The sharply divided US Senate has passed a comprehensive energy legislation for the first time in nearly a decade, forging a rare bipartisan compromise — even if the result is far less ambitious than energy packages of years past.
“It’s probably not going to be known for the sweeping changes it makes to the U.S. energy system,” said Sarah Ladislaw, director of the energy program at the Center for Strategic and International Studies.
“But it is a big deal because it shows bipartisan energy policy is still possible. In this Congress, in energy policy, that matters.”
Crafted by Energy and Natural Resources Committee Chairman Lisa Murkowski, an Alaska Republican, and the panel’s top Democrat, Maria Cantwell of Washington, the bipartisan measure, S. 2012, seeks to upgrade the nation’s aging pipeline and power infrastructure, boost energy efficiency in federal buildings and streamline applications for exports of liquefied natural gas.
It’s not as far-reaching as the energy packages that cleared Congress in 2005 and 2007 — which boasted hallmark programs such as the Renewable Fuel Standard — but its passage would be milestone for a Senate known for gridlock.

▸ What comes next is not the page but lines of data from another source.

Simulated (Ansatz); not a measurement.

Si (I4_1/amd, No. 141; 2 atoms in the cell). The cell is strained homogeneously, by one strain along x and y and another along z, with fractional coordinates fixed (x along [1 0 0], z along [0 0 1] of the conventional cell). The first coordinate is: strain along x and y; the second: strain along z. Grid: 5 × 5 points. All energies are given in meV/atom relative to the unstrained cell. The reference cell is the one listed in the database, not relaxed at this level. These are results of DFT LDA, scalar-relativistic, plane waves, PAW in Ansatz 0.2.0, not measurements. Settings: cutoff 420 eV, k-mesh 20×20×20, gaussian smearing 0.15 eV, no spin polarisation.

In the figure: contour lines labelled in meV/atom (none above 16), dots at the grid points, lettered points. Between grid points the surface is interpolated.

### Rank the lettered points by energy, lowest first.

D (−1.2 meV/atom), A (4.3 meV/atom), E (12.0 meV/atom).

“Legislation is back and forth, give and take,” Murkowski said of the compromises that she made to get a bill to the floor. Nevertheless, “I think there’s recognition that what we have built is a substantive, solid package.”
The chamber last passed a broad energy measure during the George W. Bush administration, clearing a bill that aimed to increase U.S. energy independence by cutting reliance on imported oil and boosting fuel economy standards for cars. Since then, the U.S. energy landscape changed, as shale production made the country the world’s largest oil and gas producer and cut reliance on imports. And, under President Barack Obama, energy bills have stalled over partisan differences about climate change.
Murkowski and Cantwell, aiming to avoid a political morass, drafted a bill that addresses some of the nation’s most pressing energy issues while skirting those most likely to provoke partisan debate. Nowhere in the bill’s 424 pages is there a provision about ethanol or greenhouse-gas emissions from the power sector, two of the most politically charged issues.